ZIM to be sold to Hapag-Lloyd and FIMI in $3.7bn (£2.8bn) deal

Israel’s shipping giant, ZIM Integrated Shipping Services, is set to be sold to Germany’s Hapag-Lloyd and the Israeli private equity firm FIMI Opportunity Funds. The transaction is valued at approximately $3.7 billion.

Notably, Hapag-Lloyd’s shareholder base includes the Qatar Investment Authority, which owns roughly 12.3% of the company, and Saudi Arabia’s sovereign wealth fund, which holds a stake of around 10.2%.
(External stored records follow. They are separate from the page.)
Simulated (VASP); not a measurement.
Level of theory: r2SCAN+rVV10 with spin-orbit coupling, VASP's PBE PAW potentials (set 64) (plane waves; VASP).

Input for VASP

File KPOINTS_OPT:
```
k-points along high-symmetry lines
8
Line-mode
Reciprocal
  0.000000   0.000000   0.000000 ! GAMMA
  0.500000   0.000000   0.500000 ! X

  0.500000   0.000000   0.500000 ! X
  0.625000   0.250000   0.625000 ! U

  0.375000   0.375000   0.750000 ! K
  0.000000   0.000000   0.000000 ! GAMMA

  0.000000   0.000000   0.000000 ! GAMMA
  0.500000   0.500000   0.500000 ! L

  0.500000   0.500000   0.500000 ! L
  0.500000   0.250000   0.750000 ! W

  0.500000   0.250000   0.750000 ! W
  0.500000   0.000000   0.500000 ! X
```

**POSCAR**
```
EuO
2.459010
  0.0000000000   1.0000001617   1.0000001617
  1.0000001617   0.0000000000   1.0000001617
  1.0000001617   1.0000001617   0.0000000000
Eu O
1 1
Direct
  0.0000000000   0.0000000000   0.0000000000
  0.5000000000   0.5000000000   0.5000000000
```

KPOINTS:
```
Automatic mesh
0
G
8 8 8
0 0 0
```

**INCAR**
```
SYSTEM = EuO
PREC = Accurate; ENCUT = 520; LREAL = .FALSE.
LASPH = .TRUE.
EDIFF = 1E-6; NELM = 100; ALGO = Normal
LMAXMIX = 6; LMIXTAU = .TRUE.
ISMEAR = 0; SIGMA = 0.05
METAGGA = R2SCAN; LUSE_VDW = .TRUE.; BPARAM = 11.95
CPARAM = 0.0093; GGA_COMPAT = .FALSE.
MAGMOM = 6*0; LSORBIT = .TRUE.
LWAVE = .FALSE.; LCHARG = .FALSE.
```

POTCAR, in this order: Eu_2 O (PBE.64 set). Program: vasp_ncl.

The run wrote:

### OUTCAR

Structure of the Acquisition

Reports suggest that Hapag-Lloyd will acquire the entirety of ZIM’s shares, resulting in the firm’s delisting from the New York Stock Exchange. The long-term structure remains somewhat unconventional:

Hapag-Lloyd is expected to take over ZIM’s international operations.

FIMI will reportedly assume control of ZIM’s domestic Israeli operations.

This split suggests a strategic division of assets rather than a traditional equity partnership.

State Interests and the "Golden Share"

The Israeli government will retain its "golden share" in the company. Much like the arrangement held with the national carrier El Al, this share ensures the state can rely on the company’s fleet during national emergencies and grants the government veto power over matters of national interest.

As part of the agreement, it is reported that:

  • ZIM’s senior management must remain based in Israel.
  • A specific quota of vessels must remain under Israeli ownership.

The completion of the deal remains subject to regulatory approval. Once the final "green light" is given, control will transfer to the buyers, provided the state's specific rights are fully preserved.

This is what The Management Board of Hapag-Lloyd Aktiengesellschaft said:

"The Management Board of Hapag-Lloyd Aktiengesellschaft (“Company”) is in advanced negotiations regarding a potential acquisition of all shares in its Israeli competitor Zim Integrated Shipping Services Ltd. (“ZIM”). To date no binding agreements have been entered into. The required approvals of the transaction by the Management Board and the Supervisory Board of the Company, as well as by the competent corporate bodies of the contractual counterparties have not yet been granted. Furthermore, the consent of the State of Israel based on its special rights set forth in the articles of association of ZIM is required. In this context, negotiations with FIMI Opportunity Funds, an Israeli financial investor, for the assumption of the obligations under these special rights are well advanced. The completion of the transaction would require additional regulatory approvals and the consent of the shareholders’ meeting of ZIM."